Reimagining the Future
The move to free ourselves from the automobile and build, rebuild, and sustain walkable communities has been going on for a couple of decades now. But the idea is really starting to take hold, even in the automobile’s fortress—the suburbs—as the reinvention of many suburban malls as mixed-use town centers starts to emerge. It has even taken root in the US military. The Department of Defense’s “Healthy Base Initiative” built pedestrian and bike infrastructure at a lower cost than auto infrastructure, with a greater benefit to health and wellbeing received the 2016 Award for Excellence from the Balanced Scorecard Initiative for significant breakthrough results on 14 pilot sites. While technology, from the car to food delivery apps, has changed the way we design and live in cities, it is critical we consider the holistic impact beyond convenience and access.
Think Space Positive
The lifeblood of any community is not the buildings themselves; it is the activity of its residents. Our job is to envision viable and vibrant uses. To this end, we create spaces that support activity and position them for uses that bring them to life. The buildings are, in fact, last on a list of master planning design considerations.
- Place. What is the nature of the place now, what does it “want” to become?

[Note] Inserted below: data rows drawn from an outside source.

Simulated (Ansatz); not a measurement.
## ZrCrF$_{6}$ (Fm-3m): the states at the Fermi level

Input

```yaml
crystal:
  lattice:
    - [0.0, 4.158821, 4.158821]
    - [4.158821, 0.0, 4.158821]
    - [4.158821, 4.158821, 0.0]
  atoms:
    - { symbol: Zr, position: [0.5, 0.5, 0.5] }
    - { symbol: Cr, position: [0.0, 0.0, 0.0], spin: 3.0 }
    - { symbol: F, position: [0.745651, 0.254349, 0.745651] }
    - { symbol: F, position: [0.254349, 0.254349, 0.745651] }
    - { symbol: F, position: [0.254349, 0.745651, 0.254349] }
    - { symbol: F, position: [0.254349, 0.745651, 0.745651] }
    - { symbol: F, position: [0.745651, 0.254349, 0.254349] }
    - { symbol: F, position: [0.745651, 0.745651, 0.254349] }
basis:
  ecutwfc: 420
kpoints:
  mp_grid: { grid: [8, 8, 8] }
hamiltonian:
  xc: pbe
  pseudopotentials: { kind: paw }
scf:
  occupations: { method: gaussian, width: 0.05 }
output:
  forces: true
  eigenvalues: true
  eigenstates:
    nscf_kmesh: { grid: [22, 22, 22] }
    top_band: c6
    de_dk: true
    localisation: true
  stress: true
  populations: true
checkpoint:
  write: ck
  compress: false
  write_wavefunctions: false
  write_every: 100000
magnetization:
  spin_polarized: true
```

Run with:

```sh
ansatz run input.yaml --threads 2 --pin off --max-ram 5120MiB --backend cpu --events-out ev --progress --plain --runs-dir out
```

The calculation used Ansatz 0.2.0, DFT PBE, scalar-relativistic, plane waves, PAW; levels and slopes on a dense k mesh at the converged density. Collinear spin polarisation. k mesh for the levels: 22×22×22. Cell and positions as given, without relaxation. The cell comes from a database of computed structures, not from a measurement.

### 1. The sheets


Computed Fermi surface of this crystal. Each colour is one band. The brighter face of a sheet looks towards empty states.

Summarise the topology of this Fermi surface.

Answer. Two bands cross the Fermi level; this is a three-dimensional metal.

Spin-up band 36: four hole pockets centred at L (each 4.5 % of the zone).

- People. Who are the people that will want to be in a place like this?
- Spaces and Uses. Which uses support occupant activities, and what spaces do these need?
- Buildings. How should we design buildings to create the spaces and house desired uses?
The first thing to be designed is the spaces that engender an authentic identity, or sense of place, and a circulation pattern that generates footfall patterns for a variety of densities. Retail can’t be everywhere; just where it makes sense. To this end, we design pedestrian-traffic hotspots so retail activities can blossom, having directed enough people to support something economically sustainable.
All of this suggests that investment in the public realm as a success criterion is well worth it, even though it doesn’t necessarily turn up on the rental roles. Public property improvements benefit everyone.
Affect Change and Build a Resonant Brand
Redefining experiences and turning perception on its head can be done at every scale. We do this through Urban Frameworks, designing entirely new cities for hundreds of thousands of people; Catalyst Projects, new town centers for smaller communities; and even Tactical Urbanism, pop-up retail and art installations to activate public spaces, from art walks to food service kiosks along the Pike Place Water Front. Places can win a place in people’s heart and in their daily travels as an image or brand that resonates with people as authentic and relevant.
American author Seth Godin defines the brand of a thing or a place as “expectations, memories, stories, and relationship.”
Often the sites that redefine communities are large sites that were originally designed for public or industrial use and have outlived their purpose. Sometimes, these sites find themselves on land that has been surrounded by a growing city, with an increasing land value that the existing use can no longer support. This is where master plans for sites from 3 acres to 3 square miles can deliver tremendous value for developers, and society.
Building Version 4.0, and Authentic Placemaking
Crucial to the creation of authentic places that are rooted in their location is an understanding of the history of the site, and the community. Most of the sites we look at, but not all, are brownfield rather than greenfield sites with a deep, corresponding history of use.
We always consider the original natural state for our environmental stewardship targets but, in addition, there are usually a few generations of development. As an example, here in the Pacific Northwest, we often find original land use and development in support of the First Nations residents. The second generation of use was the settlers of the 19th century, known for their timber, agriculture, and fishing industries. The third iteration of use would be the auto nation of the post-war era. This brings us to the current day where rising densities and the larger land parcels of the automotive era come together to deliver an opportunity for Development 4.0: Building new, walkable neighborhoods.
Measure Outcomes to Deliver Data-Driven Design
At the outset of a project we work with our clients to establish their goals for the development, and look at potential metrics to assure that the evolution of the project stays on course. Once the project is completed and operating, we need to measure established metrics, from density to space usage to pedestrian traffic, to ensure we have achieved our goals. This is also a crucial time to identify opportunities to fine tune and adjust the networks of uses and movement. This is where the Smart Cities, and real-time data, can figure into the creation of our communities.